I created those visuals with ggplot2,
one of the core packages of the tidyverse.
Ggplot2 is R's most popular visualization package,
and for good reason.
It's a powerful and user-friendly data viz tool.
Up next, you'll learn how to write and execute
all the code we previewed earlier.
You'll learn how to use ggplot2 to create a variety of plots,
organize and represent different variables in your data set,
and customize the look and feel of your visuals.
Working with ggplot2 can help you
get the most out of your data.
Your new data viz skills will also
make it easier to learn other parts of R. Going forward,
you'll be better able to visualize
the results of any change you make to your data.
Plus, you get an immediate result for all your hard work,
which is one of my favorite parts
of creating plots in ggplot2.
Just enter some code, run it, and out comes
a cool-looking visual that helps you and others understand
your data.
Visualization is a key part of a data analyst's workflow,
and R lets you move back and forth
between analysis and visualization
quickly and easily.
I'm looking forward to showing you what ggplot2 can do.
[MUSIC PLAYING]
In this video, we'll focus on ggplot2.
We'll learn about its main features and functions,
and how it can help you visualize your data.

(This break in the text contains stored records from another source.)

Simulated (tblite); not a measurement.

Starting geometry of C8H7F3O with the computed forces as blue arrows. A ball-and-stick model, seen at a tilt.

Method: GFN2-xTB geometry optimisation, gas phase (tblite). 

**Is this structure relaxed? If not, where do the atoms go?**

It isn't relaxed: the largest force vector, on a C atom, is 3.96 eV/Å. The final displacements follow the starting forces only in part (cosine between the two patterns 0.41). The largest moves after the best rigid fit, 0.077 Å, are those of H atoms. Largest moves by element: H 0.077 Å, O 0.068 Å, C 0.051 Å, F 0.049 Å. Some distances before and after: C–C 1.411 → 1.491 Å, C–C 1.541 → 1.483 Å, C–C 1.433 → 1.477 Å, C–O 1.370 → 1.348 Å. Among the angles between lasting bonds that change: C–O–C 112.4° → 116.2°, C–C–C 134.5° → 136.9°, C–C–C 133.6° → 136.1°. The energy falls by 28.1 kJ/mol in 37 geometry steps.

First, let's talk about some different visualization
packages you can use with R. Base R has its own package,
and there are other useful packages you can add.
They'll help you do almost anything
you want with your data, from making simple pie
charts to creating more complex visuals like interactive graphs
and maps.
General purpose packages like Plotly
let you do a wide range of visualization functions.
Others, like RGL, focus on specific solutions
like 3D visuals.
Some of the most popular include ggplot2, Plotly, Lattice, RGL,
Dygraphs, Leaflet, Highcharter, Patchwork,
gganimate, and ggridges.
Personally, ggplot2 is my favorite for data analysis.
It's both powerful and flexible.
With a little bit of code, you can create
all kinds of different plots.
You can use ggplot2 on its own or extend its powers
with other packages.
Plus, it's the most popular visualization package in R.
A lot of data analysts prefer to use
ggplot2, which is why we're using ggplot2 here.
ggplot2 was originally created by the statistician
and developer Hadley Wickham in 2005.
Wickham's inspiration for creating ggplot2
came from the 1999 book "The Grammar of Graphics,"
a scholarly study of data visualization by computer
scientist Leland Wilkinson.
The first two letters of ggplot2 actually
stand for grammar of graphics.
And in the same way the grammar of a human language
gives us rules to build any kind of sentence,
the grammar of graphics gives us rules
to build any kind of visual.
So ggplot2 has some basic building blocks
that you can use to create plots.
In other words, when you learn the basic steps
for creating a plot in ggplot2, you
can reuse these steps to create lots
of different kinds of plots.
Plus, you can add or remove layers of detail to your plot
without changing its basic structure or the underlying
data.
This makes ggplot2 really powerful.
In the next video, we'll go over these steps one by one.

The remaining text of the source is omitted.